AN INTRODUCTION ABOUT ART & EXCHANGE
Today, there is an art movement based on art exchange. It is a planetary
Network of thousands of artists exchanging art with one another and using
communication-media as art-media (post, telegraphy, telex, telefax, telephone,
computer, etc.). This art-circuit is probably the biggest art-movement,
that has ever been in the history of art. And it keeps on growing every
day... This art-circuit is usually called Mail-Art Network, because the
post-system is mostly used as the exchange-medium. Yet, there does not exist
"one" organized Network. Every mail-artist or exchanger has his
own mailing-list, which comprises his (smaller or wider) circuit. When
someone is talking about "THE" Network, he is talking about all
those (overlapping) circuits together.
Since the early "slow motion" correspondence or art-exchange of
artists of Fluxus, Nouveau Réalisme, Gutai, poesia visiva, concept-art
and the New York Correspondence School, the Network has evolved into a structure
of global measurements with "fast motion" effects. Thousands
of artists are every day (= every night !) communicating with one another.
It is evident that this entails a lot of communication problems. For instance,
the impossibility to correspond with "all" other artists. And
the paradox of this situation is: the harder one works in the network, the
more answers one gets AND the harder one has to work!
From an econonomic point of view, Mail-Art (or Correspondence art, or Exchange-Art)
includes e.g. the production, distribution and consumption of material and
immaterial Mail-Art goods in the world. Typical herewith is that these three
components (usually) stay together in the hands of the artists. Mail-artists
don't distribute their art via official galleries, but via the "alternative"
planetary Network. The existence and working of Mail-Art returns to an
ancient form of barter. It is a primitive structure of direct and free barter
of art without our classic medium of art-exchange, the fetish "money".
In this respect we must agree that (in principle) the art-exchangers value
the received higher than the exchanged. Otherwise they would not exchange!
This comes also through the fact that they (mostly) value the "act
of exchanging" (the communication) itself higher than the "objects
or information of exchange". So the "exchange-VALUE" does
not really matter. But of course, this is not an absolute assertion.
This economic aspect of Mail-Art or Art-Exchange can be indicated as "idealistic".
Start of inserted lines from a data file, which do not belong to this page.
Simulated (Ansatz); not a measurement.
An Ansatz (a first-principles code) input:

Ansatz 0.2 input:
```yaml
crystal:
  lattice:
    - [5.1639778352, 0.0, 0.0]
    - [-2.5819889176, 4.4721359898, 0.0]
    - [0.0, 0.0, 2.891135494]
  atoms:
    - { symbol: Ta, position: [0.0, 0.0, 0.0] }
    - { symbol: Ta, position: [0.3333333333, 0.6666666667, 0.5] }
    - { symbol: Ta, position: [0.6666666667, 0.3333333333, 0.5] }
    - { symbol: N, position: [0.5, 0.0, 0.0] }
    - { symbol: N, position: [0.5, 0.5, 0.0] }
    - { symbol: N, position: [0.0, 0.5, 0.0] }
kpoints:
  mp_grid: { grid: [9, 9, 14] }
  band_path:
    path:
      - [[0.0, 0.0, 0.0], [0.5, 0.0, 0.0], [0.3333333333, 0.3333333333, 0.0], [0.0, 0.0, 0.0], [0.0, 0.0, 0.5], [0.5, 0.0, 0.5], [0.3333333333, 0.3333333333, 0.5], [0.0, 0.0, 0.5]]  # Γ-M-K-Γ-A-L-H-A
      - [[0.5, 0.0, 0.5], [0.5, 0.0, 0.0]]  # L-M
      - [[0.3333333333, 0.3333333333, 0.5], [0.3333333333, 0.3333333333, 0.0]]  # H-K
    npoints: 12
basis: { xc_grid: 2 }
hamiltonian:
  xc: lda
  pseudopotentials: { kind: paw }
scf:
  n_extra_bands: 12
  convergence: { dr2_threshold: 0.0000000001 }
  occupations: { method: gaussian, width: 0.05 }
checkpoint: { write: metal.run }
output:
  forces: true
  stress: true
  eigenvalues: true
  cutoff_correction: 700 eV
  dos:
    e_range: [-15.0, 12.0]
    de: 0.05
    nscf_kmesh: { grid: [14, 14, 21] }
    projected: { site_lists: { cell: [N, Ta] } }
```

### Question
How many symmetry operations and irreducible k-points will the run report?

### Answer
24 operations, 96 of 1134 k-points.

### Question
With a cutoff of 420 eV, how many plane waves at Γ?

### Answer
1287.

The exchange is based on mutual trust and belief. But this idealism is
not forever. E.g. when artist B never answers the sendings of A, sooner
or later the oneway communication or "pseudo-exchange" will
stop. So, the "materialistic" aspect of receiving an aswer (in
the form of a catalogue, a list of addresses or a personal letter) is especially
important for its "psychological" (and thus, practical) consequences
: staying in communication.
Mail-Art is a "Multilateral" art-form. It includes e.g. artists'books,
audio- and video-art, periodicals, copy-art, assemblings, artists'postage
stamps, language-art, postcards, recycling-art, electronic art, stamp-art,
etc... As long as a work can be transmitted or mailed (integral or in parts)
all techniques, materials or methods can be used. Mail-Art is also an
"encounter-place" of artists of different social classes, different
cultures, different ages, different ideologies, etc. But maybe more significant
than what they have different, are the aspects they have in common: what
brings and holds them together. A mail artist is often a disappointed artist.
Not disappointed in art, but in the art-industry of the leading galleries
and museums. Being a member of a planetary art movement helps him to transcend
this isolation and alienation in art. In the network he/she is a part of
a big art-community but WITHOUT losing his/her own identity and individuality.
But especially the thrill of working together with thousands of artists
is an extremely new experience and sensation in the evolution of art.